I can't put a finger on the exact moment, but at some stage across the Anzac weekend to end all Anzac weekends, I went full poppy and suddenly realised that I was taking life far too seriously. Or, to put it another way: the one thing I wasn't taking seriously enough was remembering that life should be fun.
To be fair, I think by the time the Last Post was playing for the umpteenth time on Anzac Weekend, I probably wasn't the only one feeling this way. But when I sat myself down to pull myself together, however, I realised it wasn't just Anzac overload that was sucking the joy from my world; this was a self-fulfilling situation that needed to stop.

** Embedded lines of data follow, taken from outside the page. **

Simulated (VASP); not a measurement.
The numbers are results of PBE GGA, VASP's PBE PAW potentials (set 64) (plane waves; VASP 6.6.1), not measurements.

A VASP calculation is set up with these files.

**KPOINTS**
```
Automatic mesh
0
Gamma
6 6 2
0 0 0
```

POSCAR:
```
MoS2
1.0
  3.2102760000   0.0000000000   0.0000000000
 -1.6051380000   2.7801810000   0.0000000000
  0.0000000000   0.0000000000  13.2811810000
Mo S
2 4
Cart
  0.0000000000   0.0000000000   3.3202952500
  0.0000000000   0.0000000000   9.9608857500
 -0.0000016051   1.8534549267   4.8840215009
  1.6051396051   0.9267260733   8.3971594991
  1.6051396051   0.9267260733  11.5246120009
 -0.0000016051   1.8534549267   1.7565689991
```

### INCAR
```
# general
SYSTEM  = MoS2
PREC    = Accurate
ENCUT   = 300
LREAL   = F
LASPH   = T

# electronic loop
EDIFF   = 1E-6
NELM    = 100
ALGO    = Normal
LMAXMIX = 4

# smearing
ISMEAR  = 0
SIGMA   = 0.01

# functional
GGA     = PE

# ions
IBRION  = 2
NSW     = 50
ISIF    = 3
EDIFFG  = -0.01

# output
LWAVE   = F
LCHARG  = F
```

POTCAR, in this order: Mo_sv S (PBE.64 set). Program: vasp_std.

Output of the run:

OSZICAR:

Work, I realised, was the main culprit; and when what you're doing for a living is taking away the fun of living, then it is a problem that must be dealt with. Heck, even the stupid comments about this column were starting to get under my skin. That shouldn't happen; life shouldn't be influenced by what random people with fake names think.
(Side note #1: to all those science geeks out here who kindly wrote in to tell me I was an advocate for a return to the Dark Ages, maybe something else the Large Hadron Collider can do is teach science geeks to recognise when someone is taking the piss. You don't have to like it, just identify it for what it is. Mentioning Paul Henry in relation to infinite universes wasn't enough of a clue?)
Clearly something is well out of whack, in terms of my life's fun/serious balance at this present point of time and, to cure this situation, what I need in my life is relentless positivity. Well, maybe not "relentless" positivity because that sounds very tiring after a while. Also probably quite annoying. And not very New Zealand.